Nevertheless, the report does provide some comparisons with other metro areas in the nation. The map on the last page of the report shows that among the metro areas in Colorado, Pueblo, Colorado Springs, Grand Junction and Greeley have unemployment rates (not seasonally adjusted) above the national rate of 8.7 percent (not seasonally adjusted). During February 2012, Denver metro, Boulder and the Ft. Collins-Loveland area had unemployment rates below the national rate.
These results are identical with January's findings for each of the state's metro areas.
Statewide, Colorado's unemployment rate (seasonally adjusted) remains below the national rate, and has been below the national rate since 2005.
The Boulder and Fort Collins areas have posted better unemployment rates than the nation for quite some time. Denver has in the past several months dropped below the national rate.
National comparisons remain important insofar as perceptions of the local job market drive household creation in Colorado. As long as Colorado is perceived as being a better job market than many metro areas in the nation, such a perceptions will foster household creation and population growth in the state.

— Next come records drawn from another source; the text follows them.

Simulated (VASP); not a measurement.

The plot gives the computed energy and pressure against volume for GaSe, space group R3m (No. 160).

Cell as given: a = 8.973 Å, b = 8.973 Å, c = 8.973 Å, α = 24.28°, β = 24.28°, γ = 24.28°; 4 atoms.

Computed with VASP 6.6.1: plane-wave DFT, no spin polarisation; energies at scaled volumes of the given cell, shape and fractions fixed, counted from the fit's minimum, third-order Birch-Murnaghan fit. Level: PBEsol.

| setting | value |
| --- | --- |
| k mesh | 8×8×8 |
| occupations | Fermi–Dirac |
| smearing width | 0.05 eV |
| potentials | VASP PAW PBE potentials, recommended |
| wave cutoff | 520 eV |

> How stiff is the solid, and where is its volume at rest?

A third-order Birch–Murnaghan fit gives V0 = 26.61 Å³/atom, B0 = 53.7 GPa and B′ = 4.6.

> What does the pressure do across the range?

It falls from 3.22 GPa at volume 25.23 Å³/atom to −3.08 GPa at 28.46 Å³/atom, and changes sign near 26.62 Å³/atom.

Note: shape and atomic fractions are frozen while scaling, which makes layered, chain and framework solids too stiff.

According to today's BLS report:
Unemployment rates were lower in February than a year earlier in 344 of the 372 metropolitan areas, higher in 19 areas, and unchanged in 9 areas, the U.S. Bureau of Labor Statistics reported today. Thirteen areas recorded jobless rates of at least 15.0 percent, while 12 areas registered rates of less than 5.0 percent. Two hundred sixty-seven metropolitan areas reported over-the-year increases in nonfarm payroll employment, 98 reported decreases, and 7 had no change. The national unemployment rate in February was 8.7 percent, not seasonally adjusted, down from 9.5 percent a year earlier.